For those wishing a perspective on the encroaching war on Iraq, Stealing The Fire , a 96-minute documentary, produced and directed by John S. Friedman, takes us into the intriguing story of Karl-Heiz Schwabb, a German technician. Schwabb having worked for Degussa, a German firm supplying nuclear technology to many developing nations, was accused of selling nuclear technology to Saddam Hussein. The paradox of the story is how the German nuclear program, from its inception during the reign of Hitler, was courted by both the Soviets and the Americans for its know-how. Now countries such as Pakistan have also received crucial information from German technology, according to this documentary.

The Czech Film The Wild Bees , by Bohdan Slama, was an entertaining but slightly shallow feature depicting very basic country life in rural Czechoslovakia, where eating, screwing and drinking dominate the primal senses of most. Amusing but nothing out of the ordinary.

Guardian of The Frontier

is a beautifully shot feature by Slovenia’s first woman feature director, Maja Weiss. It juxposes lesbian explorations within the Deliverance-type setting of a canoe trip by three female university students on a holiday outing.
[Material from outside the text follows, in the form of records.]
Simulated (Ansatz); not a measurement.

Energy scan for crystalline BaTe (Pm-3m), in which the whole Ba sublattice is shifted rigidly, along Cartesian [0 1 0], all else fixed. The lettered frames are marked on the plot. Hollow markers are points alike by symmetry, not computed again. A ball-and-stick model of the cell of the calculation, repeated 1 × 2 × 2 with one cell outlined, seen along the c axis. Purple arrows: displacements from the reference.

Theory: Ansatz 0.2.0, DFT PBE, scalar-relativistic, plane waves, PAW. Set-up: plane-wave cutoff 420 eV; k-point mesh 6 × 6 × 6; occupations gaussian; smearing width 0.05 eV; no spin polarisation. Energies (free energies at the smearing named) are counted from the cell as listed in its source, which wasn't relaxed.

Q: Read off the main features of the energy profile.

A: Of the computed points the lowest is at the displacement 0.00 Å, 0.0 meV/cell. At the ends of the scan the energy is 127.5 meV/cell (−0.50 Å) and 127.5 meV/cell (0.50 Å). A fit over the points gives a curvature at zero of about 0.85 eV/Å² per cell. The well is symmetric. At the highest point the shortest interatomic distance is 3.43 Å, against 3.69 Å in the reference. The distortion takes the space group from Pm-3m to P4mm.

is a charming 50-minute Dutch documentary on schizophrenia. The film opens up this little known world comprised of other realities and our misunderstanding of them. Directed by Boudewijn Koole.

Minor Mishaps,

by Danish Director Annette Olesen, turned out to be a very blunt feature film where a group of actors supposedly ad libbed a great deal of the screenplay while shooting. The result is a very sharp and direct film in the style of The Celebration and with a certain Dogma feel.

View From The Summit,

a 76-minute NFB documentary directed by Magnus Isaccson, attempted to follow the interests of activists, the police and a few public relations people representing the delegates to the Summit in Quebec and the demonstrations that followed. The result was a rather neutral yet informative doc in true NFB style.

By far, the most impressive as well as emotional documentary from the lot I saw was a 64-minute Czech production directed by Matej Minac. The film, narrated by Canada’s own Joe Schlesinger, depicts the story of 669 Jewish Children brought from Prague to England as refugees of Nazi-occupied Czechoslovakia. Nicholas Winton, curiously a non-Jew himself, was a 28-year-old stockbroker during the Second World War when he took it upon himself to rescue the children and arrange to deliver the kids safe into the care of British families. The film really celebrates a true feeling of accomplishment, of humanity and our potential for carrying out "the power of good."

Schlesinger himself was one of the saved children, adding a very personal touch to the fascinating story.

Minac a true craftsman of Czech cinema with various accomplished films under his belt, fine tuned his film with a great mix of interviews, archival photos and footage as well as an escalating plot line, which culminates with the now grown up children and their families actually meeting Winton in an emotional BBC talk show setting.